Just installed! Canoga Station mosaic artwork

Artwork installation has begun on the Metro Orange Line Extension! A few shots of the 27-foot-long ellipses designed by Ken Gonzales-Day for the Canoga Station are below. More information about the artwork is available here.

Thousands of tiny pieces of hand-cut mosaics are installed at one of the new platforms at Canoga Station.

Twenty-seven foot long mosaic artworks are installed at Canoga Station.

7 replies

  1. ^ I believe 1% of the cost of station construction is reserved for public art. It’s nothing new. The same situation exists at most if not all of the Metro stations in the system. Depending on one’s point of view regarding the importance of public art, there will never be “enough” income to justify public art. But keep in mind this 1% figure has helped to employ local artists, artisans, and other workers, and that’s not a bad thing, especially with high unemployment crippling the economy.

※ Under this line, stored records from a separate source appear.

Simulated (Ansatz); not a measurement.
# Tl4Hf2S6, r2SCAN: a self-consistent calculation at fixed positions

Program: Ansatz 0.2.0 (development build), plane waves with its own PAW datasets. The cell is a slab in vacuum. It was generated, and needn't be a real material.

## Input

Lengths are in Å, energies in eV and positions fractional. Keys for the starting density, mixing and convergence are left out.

  2. “Where will the money come from?”

    How about looking for ways to earn revenue first before putting in mosaic art?

    How much did it cost Metro to hire four construction workers to add in art which brings in no revenue, when they could’ve used the same number of workers to build a simple newspaper stand which would bring in additional revenue opportunities?

    Here’s an example of a newspaper stand in the Berlin Metro:

    Make money first, then install artwork. Not the other way around. It’s common sense.

  3. I disagree Neal B. Yes, the Orange is indeed “successful”, but the busway loses allot of potential passengers because at the end of the day it’s still a bus. The sigma is still there.

    Not dense enough for an expensive Red Line extension, yes, but Light Rail would have been perfect for this corridor. It has it’s own complete ROW, so there would be no street running going 55 mph from NoHo to Canoga. The trains would have preemption at all intersections, whereas buses even get red lights at minor intersections. Not to mention you can extend the LRT east to Burbank, Glendale, and the Gold Line in Pasadena.

    I think if the Orange Line was built as LRT ridership would 40,000 already.

  4. Yeah, its cheaper, but you get what you pay for. Many areas along the orange line busway are as dense as those along the expo and gold lines. The orange line bus is often packed and most certainly should have been light rail without a doubt. As someone who rides the orange line bus fairly frequently I can say it’s also too slow. This is due to a complete lack of functional signal priority/preemption which would have been a guarantee if it were a rail line due to railroad crossing gates at intersections. Its not too late. The design mistake that is the current orange line can be corrected and It should. Where will the money come from? Well, how about we stop spending hundreds of millions of dollars on useless freeway expansion projects like the 405 widening boondoggle that seems endless. And are 1-5 truck lanes really more important than say, expanding commuter rail services on Metrolink or Amtrak? Come on now…

  5. I would argue that the Orange Line is very successful, especially considering how much cheaper it was to build than a rail line. Besides, this part of the city is not super-dense, so a BRT makes sense.

  6. I also think that the 4 construction workers should have their names mentioned in this article, very good job guys. ( nice hole in pants at the knee )

  7. Just think how more successful the orangeline would be if it was a lightrail!